Thousands gather outside of Parliament in London to protest anti-Semitism in the British Labour Party, Sept. 3, 2018. Credit: Labour Against Anti-Semitism via Twitter.
Thousands gather outside of Parliament in London to protest anti-Semitism in the British Labour Party, Sept. 3, 2018. Credit: Labour Against Anti-Semitism via Twitter.

During the first six months of 2019, the highest number of anti-Semitic incidents to date were recorded in the United Kingdom in comparison to the same period in previous years, according to a new report published on Thursday by the Community Security Trust (CST).

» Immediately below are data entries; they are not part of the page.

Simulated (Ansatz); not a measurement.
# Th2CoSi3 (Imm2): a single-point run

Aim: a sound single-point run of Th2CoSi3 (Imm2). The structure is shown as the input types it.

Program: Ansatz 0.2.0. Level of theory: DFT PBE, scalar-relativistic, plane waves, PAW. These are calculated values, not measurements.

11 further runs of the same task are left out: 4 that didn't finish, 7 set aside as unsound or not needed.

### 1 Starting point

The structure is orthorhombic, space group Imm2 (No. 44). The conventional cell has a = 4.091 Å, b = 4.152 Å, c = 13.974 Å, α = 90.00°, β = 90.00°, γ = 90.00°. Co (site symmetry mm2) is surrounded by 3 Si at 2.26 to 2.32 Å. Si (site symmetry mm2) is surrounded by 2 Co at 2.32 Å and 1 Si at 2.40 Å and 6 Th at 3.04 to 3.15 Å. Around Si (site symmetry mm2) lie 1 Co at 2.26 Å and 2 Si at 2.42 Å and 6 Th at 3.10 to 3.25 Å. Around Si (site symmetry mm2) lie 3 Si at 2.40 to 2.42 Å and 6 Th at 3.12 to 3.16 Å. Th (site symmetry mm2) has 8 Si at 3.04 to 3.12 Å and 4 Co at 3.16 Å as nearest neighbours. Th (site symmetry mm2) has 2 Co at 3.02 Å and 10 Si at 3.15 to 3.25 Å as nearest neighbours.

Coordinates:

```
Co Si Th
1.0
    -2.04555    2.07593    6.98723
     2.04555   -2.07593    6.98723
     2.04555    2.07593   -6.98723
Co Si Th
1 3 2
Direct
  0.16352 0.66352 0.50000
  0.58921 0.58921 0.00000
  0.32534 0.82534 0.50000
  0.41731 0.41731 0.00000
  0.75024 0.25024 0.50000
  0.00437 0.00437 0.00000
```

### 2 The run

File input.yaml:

The CST recorded 892 anti-Jewish incidents between January and June 2019—a rise of 10 percent from the first six months of 2018—with social-media attacks accounting for 384 of the incidents.

The total number included 710 abusive acts, such as verbal abuse and anti-Semitic graffiti, and 85 incidents classified as “assaults,” an increase of 37 percent of the same type of incidents recorded in the first half of 2018.

During the first six months of 2019, 225 anti-Semitic incidents targeted random Jewish individuals, at least 110 incidents were aimed at victims who were visibly Jewish, 22 anti-Semitic incidents targeted synagogues, and 16 incidents had synagogue congregants or rabbis targeted on their way to or from prayer services.

CST reported that almost two-thirds of the 892 anti-Semitic incidents were recorded in Greater London and Greater Manchester, the two largest Jewish communities in the United Kingdom.

Of the rise in anti-Semitic incidents, CST’s chief executive David Delew said “the problem is spreading across the country and online. It reflects deepening divisions in our society, and it is causing increasing anxiety in the Jewish community. It will take people of all communities and backgrounds standing together to turn this tide of hate around.”